Where you do see warnings is if you go up to either the Appearance or Extend links here. In this case we get two warnings. One that there's an update for Drupal itself and another warning about the modules or themes. We can see what's out of date by clicking these links, available updates. Or if you ever want to check on your own without this link available, simply go up to Reports and Available updates. They both go to the same place. Now there's some debate about whether you should update core Drupal or Modules first in a situation like this.
In earlier versions of Drupal, the recommended procedure was to update modules and themes first but in Drupal 8 the file structure has changed in a way that makes me recommend updating core Drupal first. To do that we'll go to our file system. In this case it's this obsolete folder. Now, before we do anything else, I'm going to back up that folder as well as the database that drives our Drupal site. In both Mac and Windows, you can simply copy and paste. This may take a while. Now we back up the database. To do that we go to Acquia Dev Desktop, then click the link next to Local database.
From here click Export and Go. Then save it. When I go back to my file system, I see there's my database and my copy of the site. Now for the scary part: updating Drupal Core. For this you have to explicitly replace the files and then put the sites, themes, modules, and profiles folders back in place. Your site basically lives in these four folders. In most cases you actually only need to deal with the sites folder, but this is really the most thorough way to do it.

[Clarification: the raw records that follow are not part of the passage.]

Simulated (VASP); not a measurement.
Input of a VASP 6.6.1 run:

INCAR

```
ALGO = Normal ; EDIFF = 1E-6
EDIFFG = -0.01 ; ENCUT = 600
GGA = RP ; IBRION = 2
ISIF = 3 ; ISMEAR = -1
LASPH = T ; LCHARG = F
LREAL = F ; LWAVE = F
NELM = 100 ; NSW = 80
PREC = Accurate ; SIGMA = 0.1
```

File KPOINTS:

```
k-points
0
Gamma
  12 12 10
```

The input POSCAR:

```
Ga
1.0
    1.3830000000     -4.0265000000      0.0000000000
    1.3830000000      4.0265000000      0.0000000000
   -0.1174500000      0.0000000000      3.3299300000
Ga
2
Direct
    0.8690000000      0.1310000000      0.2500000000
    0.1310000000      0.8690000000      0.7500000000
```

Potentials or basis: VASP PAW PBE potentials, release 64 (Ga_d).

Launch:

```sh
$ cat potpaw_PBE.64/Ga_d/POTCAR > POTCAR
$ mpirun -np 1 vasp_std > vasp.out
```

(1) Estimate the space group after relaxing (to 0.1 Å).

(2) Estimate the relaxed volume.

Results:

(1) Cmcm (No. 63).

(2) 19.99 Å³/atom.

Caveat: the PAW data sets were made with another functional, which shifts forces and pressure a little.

To get the latest version, we go back to our site. Once there we notice that there's a Download link next to the Drupal core warning. We click it and Save the file. Then we go back to our file system and expand it. Now for the scary part. I'm going to throw away our original site, obsolete, and I'm going to rename the new copy of Drupal, the one that's up to date, obsolete. Basically it's taking the place of the old version. Now I'll open up obsolete copy and take those four folders.
That's modules, profiles, sites, and themes. I'll copy those and paste them inside this new obsolete. That will replace those folders that actually exist there now. Yup, I want to Replace everything. This may take a while. Now I go back to my site and reload this page. And there we are. Where before we had a warning, we now have a check mark showing that it's up to date. Now there's one more thing that I recommend you do even if Drupal doesn't tell you to.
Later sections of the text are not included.